Warning: This circuit operates at potentially lethal 220V AC mains voltage. The circuit should be built and used only by people who know hot to safely work with such dangerous voltages and how to built the circuit so that it is safe to use.

## General circuit operation

Solid-state light dimmers work by varying the "duty cycle" (on/off time) of the full AC voltage that is applied to the lights being controlled. For example, if the voltage is applied for only half of each AC cycle, the light bulb will appear to be much less bright than when it get the full AC voltage, because it get's less power to heat the filament. Solid-state dimmers use the brightness knob setting to determine at what point in each voltage cycle to switch the light on and off.

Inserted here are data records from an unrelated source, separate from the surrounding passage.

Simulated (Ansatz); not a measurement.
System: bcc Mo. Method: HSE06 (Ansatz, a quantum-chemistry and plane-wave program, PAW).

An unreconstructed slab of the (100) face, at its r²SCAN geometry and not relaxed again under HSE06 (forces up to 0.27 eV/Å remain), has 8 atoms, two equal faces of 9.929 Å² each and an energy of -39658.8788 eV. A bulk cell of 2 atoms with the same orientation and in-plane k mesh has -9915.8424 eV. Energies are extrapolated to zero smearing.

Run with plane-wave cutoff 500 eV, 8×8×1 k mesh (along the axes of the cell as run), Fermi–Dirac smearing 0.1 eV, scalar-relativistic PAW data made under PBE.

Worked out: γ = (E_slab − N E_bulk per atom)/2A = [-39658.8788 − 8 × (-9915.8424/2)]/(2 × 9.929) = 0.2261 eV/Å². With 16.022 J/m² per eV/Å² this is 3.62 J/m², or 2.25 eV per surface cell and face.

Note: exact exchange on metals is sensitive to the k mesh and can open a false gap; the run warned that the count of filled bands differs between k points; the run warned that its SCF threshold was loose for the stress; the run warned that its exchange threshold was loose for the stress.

The exact time when the triac is triggered relative to the zero crossings of the AC power is used to determine the power level to the light bulb. When the the triac is triggered it keeps conducting until the current passing though it goes to zero (exactly at the next zero crossing if the load is purely resistive, like light bulb). By changing the phase at which you trigger the triac you change the duty cycle and therefore the brightness of the light.

## Circuit diagram

The circuit contains a variable resistance that consists of R1 + PT1 in paralle with R2 + RV2. This variable resistance together with capacitors C1 and C2 form a delay from the mains zero crossing to the firing point of the diac. DIAC is a bidirectional trigger diode that conducts current only after its breakdown voltage (typically around 30V) has been exceeded momentarily. The larger the variable resistance feeding the capacitors, the longer it takes for the voltage across the capacitor to rise to the point where the DIAC fires turning on the triac TH1. The circuit is calibated in such way that first PT1 is turned to highest resistance values. The value of RV2 is turned in such position that the desired minumum brightness of the light bulb is reached. After this calibration the PT1 can be used to freely control the light bulb brightness at the desired control range form the maximum brightness to set minumum.

Capacitor C1 and inductor L1 make a simple radio frequency interference filter. Without it the circuit would generate quite much interference because firing of the triac in the middle of the AC phase causes fast rising current surges. The triac BT139 used in the circuit is rated for 16A continuous current when properly cooled with a large heat sink. The maximum current is less with less cooling. The components R4 and C4 for a RC nubber network that protects TRIAC from spurious triggering.